The following implication is true (as you mention):
$$q(X) \in \Bbb Z[X] \text{ monic reducible } \implies \bar q(X) \in \Bbb Z/p\Bbb Z[X] \text{ reducible for all prime } p$$
The contrapositive of this implication is:
$$\bar q(X) \in \Bbb Z/p\Bbb Z[X] \text{ irreducible for some prime } p \implies q(X) \in \Bbb Z[X] \text{ irreducible (or non monic) }$$
However, the implication
$$q(X) \in \Bbb Z[X] \text{ irreducible monic } \implies \bar q(X) \in \Bbb Z/p\Bbb Z[X] \text{ irreducible for some prime } p$$
is the converse of the first implication, which doesn't hold in general (as you provide a link to give a counter-example).

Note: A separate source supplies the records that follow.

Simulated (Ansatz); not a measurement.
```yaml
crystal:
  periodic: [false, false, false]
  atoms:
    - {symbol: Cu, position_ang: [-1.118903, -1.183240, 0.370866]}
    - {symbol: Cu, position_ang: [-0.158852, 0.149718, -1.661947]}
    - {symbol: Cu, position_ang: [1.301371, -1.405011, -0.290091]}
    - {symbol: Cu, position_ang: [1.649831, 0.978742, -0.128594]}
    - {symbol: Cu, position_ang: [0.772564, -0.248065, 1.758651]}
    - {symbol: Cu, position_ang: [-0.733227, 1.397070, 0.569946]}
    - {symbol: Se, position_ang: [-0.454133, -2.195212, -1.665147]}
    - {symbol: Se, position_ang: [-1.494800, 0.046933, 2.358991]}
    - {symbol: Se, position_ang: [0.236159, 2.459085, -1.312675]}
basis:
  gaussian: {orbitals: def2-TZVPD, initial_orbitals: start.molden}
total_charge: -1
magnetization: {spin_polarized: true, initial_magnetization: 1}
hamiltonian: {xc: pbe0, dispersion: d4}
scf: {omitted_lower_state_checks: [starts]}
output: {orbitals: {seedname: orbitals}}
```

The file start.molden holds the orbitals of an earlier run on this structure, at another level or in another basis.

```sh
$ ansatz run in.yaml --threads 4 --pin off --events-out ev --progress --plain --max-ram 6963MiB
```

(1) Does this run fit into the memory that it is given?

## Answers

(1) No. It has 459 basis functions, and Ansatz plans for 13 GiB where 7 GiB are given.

The first implication can be proven as follows:
if you assume $q= fg$ with $f,g \in \Bbb Z[X] \setminus \{±1\}$, then $\bar q = \bar f \bar g \in \Bbb Z/p\Bbb Z[X]$. If you suppose that the dominant coefficient of $q$ is not a multiple of $p$ (e.g. $q$ monic), then both $\bar f$ and $\bar g$ have positive degree, hence $\bar q $ is reducible.
More generally, if $A$ is a UFD, $a \in A$ is an element, $f \in A[X]$ is a polynomial with content $1$ and with dominant coefficient invertible in $A/(a)$, then the irreducibility of $\bar f$ in $A/(a)[X]$ gives the irreducibility of $f$ in $A[X]$. [Berhuy, theorem IV.2.3].